There have been two noteworthy developments in elite journalism in the past week or so, which I think are significant more for the reactions they inspired than for their actual importance.
First, the Trump regime assumed control of press access to White House events. The White House Correspondents' Association announced that "it would no longer coordinate shared coverage of President Donald Trump in an escalating dispute over press access to official events." "The 'WHCA cannot ensure that the reports filed by government-selected poolers will be held to the same standards that we have had in place for decades,'" announced the WHCA President, Eugene Daniels.
This change should certainly be borne in mind by all consumers of news, but how much of a change is it, really? The standards of White House press coverage have always been low. The questions asked by reporters have generally been embarrassingly low in quality, with a few notable exceptions, and those exceptions were usually met with evasive, stonewalling answers. Reporters who failed to conform with the ritual could be excluded, and it wasn't clear whether the WHCA or the White House excluded them. Despite the pretense that the press and the government are adversaries rather than collaborators, as the WHCA's announcement tacitly admits, it didn't matter.
I remembered that the White House press corps complained that Barack Obama wasn't holding press conferences in 2010, and that too was supposedly a threat to press freedom. I disagreed then, and I disagree now. The press could, in principle, refuse to play along, refuse to participate in the ritual dance between reporter and subject. In practice that would never happen, because there will always be scabs who will show up to stroke the President's or other official's ego by asking sycophantic questions.
If Obama is too long ago, the Biden-Harris administration also showed the futility of most press conferences. Biden also was elusive, and when asked, his spokespeople simply repeated the propaganda line they'd been given. Kamala Harris also evaded substantive questions during her failed presidential campaign. For what it's worth, Donald Trump has been much more available to the press than his predecessors, but few outside his cult are satisfied with the results.
The media don't really need the President's presence. I always mention the great independent reporter I. F. Stone in this connection: when he was excluded from the Washington press corps during the Truman administration, he continued working independently as an investigative reporter on his own one-person newsletter, I. F. Stone's Weekly. Some of his stories shook up US government claims; imagine what the huge media institutions could do if they devoted their resources to that kind of work, instead of cultivating connections with government insiders. In fact, they sometimes do. They don't need access. As Stone said:
I made no claims to 'inside stuff'. I tried to give information which could be documented, so [that] the reader could check it for himself ... Reporters tend to be absorbed by the bureaucracies they cover; they take on the habits, attitudes, and even accents of the military or the diplomatic corps. Should a reporter resist the pressure, there are many ways to get rid of him. ... But a reporter covering the whole capital on his own – particularly if he is his own employer – is immune from these [political] pressures.

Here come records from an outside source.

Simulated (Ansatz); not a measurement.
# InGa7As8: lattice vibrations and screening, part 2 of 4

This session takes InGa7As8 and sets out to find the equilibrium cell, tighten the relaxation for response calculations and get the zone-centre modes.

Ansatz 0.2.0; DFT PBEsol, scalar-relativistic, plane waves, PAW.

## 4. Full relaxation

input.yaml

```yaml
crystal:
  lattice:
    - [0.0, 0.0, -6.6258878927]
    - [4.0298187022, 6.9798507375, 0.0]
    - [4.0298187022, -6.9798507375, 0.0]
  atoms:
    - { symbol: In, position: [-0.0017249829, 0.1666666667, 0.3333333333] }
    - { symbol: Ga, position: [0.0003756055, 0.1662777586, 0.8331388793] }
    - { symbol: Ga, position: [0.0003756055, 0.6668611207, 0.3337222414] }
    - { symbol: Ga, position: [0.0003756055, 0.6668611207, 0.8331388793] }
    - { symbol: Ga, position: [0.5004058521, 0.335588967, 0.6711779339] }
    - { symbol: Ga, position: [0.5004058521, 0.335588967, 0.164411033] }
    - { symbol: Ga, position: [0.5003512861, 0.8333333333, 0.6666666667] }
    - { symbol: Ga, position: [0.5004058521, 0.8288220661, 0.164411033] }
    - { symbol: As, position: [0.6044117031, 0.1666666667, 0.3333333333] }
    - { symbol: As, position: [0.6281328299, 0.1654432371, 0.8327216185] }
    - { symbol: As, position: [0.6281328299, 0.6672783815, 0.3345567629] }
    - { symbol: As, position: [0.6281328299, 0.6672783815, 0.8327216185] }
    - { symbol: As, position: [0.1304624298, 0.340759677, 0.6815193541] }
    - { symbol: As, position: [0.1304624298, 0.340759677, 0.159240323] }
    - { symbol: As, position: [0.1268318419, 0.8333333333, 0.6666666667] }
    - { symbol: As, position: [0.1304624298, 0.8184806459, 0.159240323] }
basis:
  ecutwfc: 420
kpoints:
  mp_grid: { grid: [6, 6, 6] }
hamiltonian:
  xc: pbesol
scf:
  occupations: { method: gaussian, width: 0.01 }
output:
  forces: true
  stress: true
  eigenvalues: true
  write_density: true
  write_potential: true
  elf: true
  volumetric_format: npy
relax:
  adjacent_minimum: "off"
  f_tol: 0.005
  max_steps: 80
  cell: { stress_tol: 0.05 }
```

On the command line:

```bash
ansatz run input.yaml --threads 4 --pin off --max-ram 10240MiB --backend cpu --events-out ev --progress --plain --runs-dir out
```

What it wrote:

The second journalism story was Amazon founder and now owner of the Washington Post Jeff Bezos, who announced last Wednesday that the Post Opinion Page will henceforth "be writing every day in support and defence of two pillars: personal liberties and free markets."
He added the opinion section would cover other topics, but “viewpoints opposing those pillars will be left to be published by others”.Seventy-five thousand digital subscribers have reportedly canceled their subscriptions to the Post in protest of Bezos's move. There was a similar backlash last year when he announced that the paper would no longer endorse presidential candidates. He claimed that endorsements "create a perception of bias," though his intervention to kill a planned editorial endorsement of Kamala Harris did just that. Does it matter, though? These moves aren't going to make most people suddenly trust elite corporate media, or any media. From what I can tell, distrust of news media isn't based on any informed or rational evaluations anyway. Media consumers tell pollsters that they value "accuracy above all else," but how do they know what's accurate?
“There was a time when a newspaper, especially one that was a local monopoly, might have seen it as a service to bring to the reader's doorstep every morning a broad-based opinion section that sought to cover all views,” Bezos wrote. “Today, the internet does that job.”
Bezos has a point, though it doesn't make him look any better. In the days when even smaller cities had more than one newspaper, it was normal for editorials to reflect the owners' political bias, and objectivity was always a mirage. That didn't really change as the news industry became increasingly monopolized, and while Bezos's invocation of the Internet is in typical bad faith, there are more alternatives available than ever before. Even if Washington DC had several major newspapers, someone who wanted to be well-informed should look beyond the local product. In the past, such a person would at least look to the New York Times as well as the Post. There were daily radio and TV news programs, weekly news magazines, and other sources. Tearing one's hair over the misbehavior of one newspaper owner is as disingenuous as gnashing one's teeth over the loss of access to inside sources. But that's what passes for responsible commentary, then and now.